Did I understand correctly, that in the linked mode, the ext_dict feature is used to give access to the previous bytes?

Exactly. When data has to go to the beginning of the buffer again we can use ext_dict to reference data that is still part of the compressor window but is not continuous memory-wise.

PSeitz commented 3 years ago

Thank you for your patience, really exceptional quality. One thing that's missing I think are tests for the features exposed via FrameInfo, content_size, block_size and the two checksums. Currently only defaults are tested?

arthurprs commented 3 years ago

Ahh, yes :thinking: Only block mode is tested in depth. I'll try to add a few tests.

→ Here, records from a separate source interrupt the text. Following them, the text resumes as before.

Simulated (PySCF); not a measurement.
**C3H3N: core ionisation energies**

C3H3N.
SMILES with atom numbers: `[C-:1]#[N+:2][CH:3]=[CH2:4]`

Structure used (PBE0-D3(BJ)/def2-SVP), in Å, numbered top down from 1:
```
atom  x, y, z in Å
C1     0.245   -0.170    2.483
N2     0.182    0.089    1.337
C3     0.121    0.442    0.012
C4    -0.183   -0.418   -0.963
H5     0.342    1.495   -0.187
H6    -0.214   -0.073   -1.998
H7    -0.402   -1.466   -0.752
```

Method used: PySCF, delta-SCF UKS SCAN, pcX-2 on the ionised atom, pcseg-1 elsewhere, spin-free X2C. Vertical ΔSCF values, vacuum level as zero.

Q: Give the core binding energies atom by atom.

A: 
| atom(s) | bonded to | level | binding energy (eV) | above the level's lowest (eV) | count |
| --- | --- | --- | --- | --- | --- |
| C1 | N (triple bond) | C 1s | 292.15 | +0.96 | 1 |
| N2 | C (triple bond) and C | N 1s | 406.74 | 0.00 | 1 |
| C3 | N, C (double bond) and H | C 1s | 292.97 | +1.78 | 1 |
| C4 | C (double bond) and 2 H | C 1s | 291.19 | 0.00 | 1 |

Related to this. Can you enable the github actions for this PR? It says

1 workflow awaiting approval
First-time contributors need a maintainer to approve running workflows.
PSeitz commented 3 years ago

Related to this. Can you enable the github actions for this PR? It says

1 workflow awaiting approval
First-time contributors need a maintainer to approve running workflows.

It's quite annoying, I constantly need to click on approve and run, until one PR is merged.

After a contributor has at least one pull request merged into a project's repository, any future pull requests from that contributor's fork will automatically run workflows.

arthurprs commented 3 years ago

Thank you for nudging me about the tests, there were some horrendous bugs :facepalm: :facepalm: :facepalm: :facepalm: :facepalm:

PSeitz commented 3 years ago

Thank you for nudging me about the tests, there were some horrendous bugs facepalm facepalm facepalm facepalm facepalm

anything that is not covered by tests doesn't work or will be broken eventually :)

PSeitz commented 3 years ago

Time to merge finally :D Really great job!

arthurprs commented 3 years ago

Thank you :tada: Looking forwarding to using this very soon.

PSeitz commented 3 years ago

released with 0.8.0